I'd suggest you look at a few excellent and unique features of Houdini which help incredibly with animation only:

In setup:

*) The Pose operation : lets you pose Bones with extraordinary interactivity. Never seen anything like this elsewhere.

*) Handles - Persistent Handles. Houdini has many great handles/manipulators to choose from, all of which can be bound fairly easily by the user, especially when creating custom nodes.

*) HUD Sliders : Sliders on the viewport for things like facial controls.

In KeyFraming:

*) Handles can be keyed by hotkey, etc

*) The best Channel Editor (Curve Editor) around, IMHO.

*) Full Dopesheet

*) Animation Spreadsheet

*) Featured playbar -improving every week before the 7.0 release.

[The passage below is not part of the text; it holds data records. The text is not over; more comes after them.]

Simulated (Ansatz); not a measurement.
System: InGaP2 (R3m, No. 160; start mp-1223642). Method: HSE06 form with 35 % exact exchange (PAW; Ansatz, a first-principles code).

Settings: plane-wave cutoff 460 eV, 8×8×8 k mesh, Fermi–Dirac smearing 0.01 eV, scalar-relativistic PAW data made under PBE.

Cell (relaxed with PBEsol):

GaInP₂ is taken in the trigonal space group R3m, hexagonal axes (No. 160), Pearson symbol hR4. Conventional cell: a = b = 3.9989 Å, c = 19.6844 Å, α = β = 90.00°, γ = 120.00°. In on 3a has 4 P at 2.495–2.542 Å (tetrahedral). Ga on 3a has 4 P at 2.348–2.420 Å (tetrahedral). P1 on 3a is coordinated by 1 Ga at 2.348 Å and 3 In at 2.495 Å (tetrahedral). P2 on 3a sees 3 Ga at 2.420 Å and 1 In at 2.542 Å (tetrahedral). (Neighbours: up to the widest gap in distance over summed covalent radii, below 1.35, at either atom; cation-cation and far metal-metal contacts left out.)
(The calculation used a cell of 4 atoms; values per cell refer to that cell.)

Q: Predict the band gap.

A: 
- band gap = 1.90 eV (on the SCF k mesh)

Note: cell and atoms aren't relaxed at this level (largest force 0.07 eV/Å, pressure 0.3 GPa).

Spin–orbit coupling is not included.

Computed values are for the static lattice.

*) Playbar middle-click-drag HOLD animation to duplicate poses.

*) Expressions in any field for cycles, etc.

In curve manipulation/processing:

*) CHOPs - shift/slide/warp/load/save/composite/blend/smooth/whatever groups of animation channels. Not enough can be said about the power of CHOPs and animation processing.

*) Motion capture data can be processed by CHOPs effectively.

I stuck to the animation tools because you could write several pages on the rigging, skinning, binding, blah blah blah in Houdini.

Hope this helps you out a little...

Check out the example characters can come with Houdini (look in the help for the little girl character).

Jason

:)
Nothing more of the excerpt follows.